If you knew you were NEVER going on another date again or finding the partner you’ve been dreaming of, what would you do instead to live your best life?
Now I’m not saying you’re going to stay single. Not at all. But I am posing the question for a very specific purpose…
What if you were to do, now, whatever would make you most happy, without the guy, the wedding, or your future children? Would you write the book you’ve always wanted to, go back to school, make the real time for your friends and family you’ve been dreaming of, prioritize yourself in radical ways…?
What I’m recommending is that you surrender fully to the possibility of being single – and embrace it.
So why would a dating coach say THAT? Let me explain a little further.
What I See Often
I’ve worked with too many women who have distracted themselves from their own single reality for years, hung up on the guy from high school who got away, or the office crush that will one day finally notice them, or the long-time guy friend they’ve been pining for since the smart phone came out.
I’ve also known women who think partnership or marriage will just happen but don’t take any real action on their part towards dating, being available, or meeting someone. And then they talk about how there are no single, available men where they live.
Whether it’s getting lost in fantasy or complaining about why it never works out for them, this becomes a type of band-aid covering deeper truths, thinking it’ll lead them to love – instead of looking a little deeper into what’s really getting in the way.
What’s most critical is that we don’t put our own dreams, values, goals, and priorities on hold while we’re waiting for partnership. There is so much fulfillment, creative expression, and rewarding experiences available to us now – right now – that we limit ourselves by not living our best lives, single or not.
The path to partnership is a fascinating one when we really slow down and look at what our quest for it is calling us to do. Often, it’s about something within us that needs to be seen, grown, heard, healed, or accepted and in doing so, we release and remove the obstacles standing in our way. Have you taken a deeper look?
Additionally, when we don’t accept the truth of our lives – wherever that may be, even outside the realm of love and dating – we get so far off-track thinking about what we should have or why we don’t haveit, that engaging in unhelpful behaviors begins and we feel even more stuck.
The Gift of Reality
When we don’t have the relationship or partnership we want, sometimes a victim mentality sets in as we try to deal with it (yes, we’re human and it can be easy to go there). Other times there’s almost a frenetic, white-knuckle energy, doing anything and everything to get that partnership, like using 5 dating apps at once that we get lost in. It can also send us down a road of endless self-help, self-fixing and harsh self-criticism.
All very tough, difficult, and ineffective. Yet so very common, leaving many still single.
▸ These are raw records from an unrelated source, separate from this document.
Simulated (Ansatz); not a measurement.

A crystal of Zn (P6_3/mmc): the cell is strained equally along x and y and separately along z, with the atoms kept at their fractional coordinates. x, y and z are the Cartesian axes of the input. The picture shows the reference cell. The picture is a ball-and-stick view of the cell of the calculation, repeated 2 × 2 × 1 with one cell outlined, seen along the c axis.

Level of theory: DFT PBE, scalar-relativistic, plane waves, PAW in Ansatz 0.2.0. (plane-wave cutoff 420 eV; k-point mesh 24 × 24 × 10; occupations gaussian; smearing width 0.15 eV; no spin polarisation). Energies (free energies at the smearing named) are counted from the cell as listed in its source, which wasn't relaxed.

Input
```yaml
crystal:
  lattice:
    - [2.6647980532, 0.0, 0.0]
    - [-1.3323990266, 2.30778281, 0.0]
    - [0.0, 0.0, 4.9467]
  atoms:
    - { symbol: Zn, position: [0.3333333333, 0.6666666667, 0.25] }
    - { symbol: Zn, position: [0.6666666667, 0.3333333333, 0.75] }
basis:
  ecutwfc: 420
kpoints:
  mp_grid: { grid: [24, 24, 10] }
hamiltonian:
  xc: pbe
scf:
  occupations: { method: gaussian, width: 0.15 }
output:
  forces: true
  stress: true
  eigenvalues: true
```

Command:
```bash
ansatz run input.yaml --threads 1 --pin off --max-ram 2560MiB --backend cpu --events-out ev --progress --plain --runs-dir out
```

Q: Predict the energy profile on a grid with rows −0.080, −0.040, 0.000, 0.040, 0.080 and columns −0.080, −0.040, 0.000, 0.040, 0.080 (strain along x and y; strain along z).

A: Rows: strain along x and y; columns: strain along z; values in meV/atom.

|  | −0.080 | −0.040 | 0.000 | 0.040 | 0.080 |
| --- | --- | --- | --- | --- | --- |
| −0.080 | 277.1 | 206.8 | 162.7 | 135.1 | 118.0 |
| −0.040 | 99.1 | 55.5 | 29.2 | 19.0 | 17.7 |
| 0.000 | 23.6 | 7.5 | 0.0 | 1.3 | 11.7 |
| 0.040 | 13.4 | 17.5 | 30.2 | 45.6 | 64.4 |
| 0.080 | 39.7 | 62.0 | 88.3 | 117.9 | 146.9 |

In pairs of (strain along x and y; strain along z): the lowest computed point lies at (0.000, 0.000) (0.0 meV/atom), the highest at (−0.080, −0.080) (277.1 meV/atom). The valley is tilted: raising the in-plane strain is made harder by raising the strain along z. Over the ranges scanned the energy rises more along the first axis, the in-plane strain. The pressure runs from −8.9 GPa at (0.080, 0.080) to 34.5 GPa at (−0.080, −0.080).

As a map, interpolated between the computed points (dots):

When we accept and embrace exactly where we are Right Now (letting go of the prince on a white horse fantasy), and step away from the awareness of the things we DON’T have, it’s sobering.
In doing so we also connect with our own reality in a new way. It can lead to a newfound gratitude and recognition of what we DO have that’s positive, including all the qualities that truly make you a great catch in the dating world.
The Power Of What Is
Surprisingly this acceptance can be calming and lead to clarity about what we REALLY want, instead of the fantasy that’s been distracting us and spinning our wheels. With that new perspective we can choose with a clearer head new paths towards our deepest desires. Creating a fresh Vision for Love can be one way to do that. Read more about creating yours HERE.
When we move ahead with our lives rather than waiting for them to begin with the partner we think we’re supposed to share it with, that’s when life gets interesting.
So, embrace your own single reality, sit with the sadness or pain, and let it lead you to deeper healing, removing the real obstacles to love. Then enjoy singlehood, get grateful for it, move your life forward pursuing what would make you happiest in that single space. Hold onto your Vision for Love in the process, trusting the inspired action that emerges (even small steps can be powerful) and while you do that, you just might be surprised by WHO meets you along the way.